Kettner's restaurant, Soho

One of the world’s most famous Jazz clubs, a venue that has hosted the likes of Glenn Miller, Linda Lewis and Paul Rodgers, is Ronnie Scott’s, the setting for our 2012 film, Sonny Rollins ’74 Rescued. This film, as you can tell from the title, was originally recorded in 1974, and sees Sonny Rollins performing alongside some of his friends to a large audience. The footage was discovered in a loft in a very poor state, rescued by Arena and broadcast in almost its original beauty in 2012. The film evokes the ambience of the famous jazz lounge, bringing a bit of Ronnie Scott’s to a living room near you.

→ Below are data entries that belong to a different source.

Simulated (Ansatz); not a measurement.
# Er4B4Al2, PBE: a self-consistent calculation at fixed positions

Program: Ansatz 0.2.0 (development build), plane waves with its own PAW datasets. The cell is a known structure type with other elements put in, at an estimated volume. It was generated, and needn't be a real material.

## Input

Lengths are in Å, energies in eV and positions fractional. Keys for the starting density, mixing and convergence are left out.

In Arena’s film, The Art of the Radio Times and the Eye of the Eye (directed by David Wheatley and Anne James in 1981), the staff of the famous, and sometimes controversial magazine, Private Eye, talk the audience through the history of the magazine. The Eye's co-founder and second editor Richard Ingrams also reflects on the importance of the magazine's location. In 1981 the office was situated above one of Soho’s many sex shops. Ingrams suggests that Private Eye’s seedy offices helped to keep the magazine rooted in the real world: the exciting squalor of Soho over the staid, elite political world of Westminster.

Soho is a place that Arena has been lucky enough to film over the years, and is a place with many more stories to come, though these stories might perhaps relate less to sex shops, pubs and satire, and more to luxury housing developments...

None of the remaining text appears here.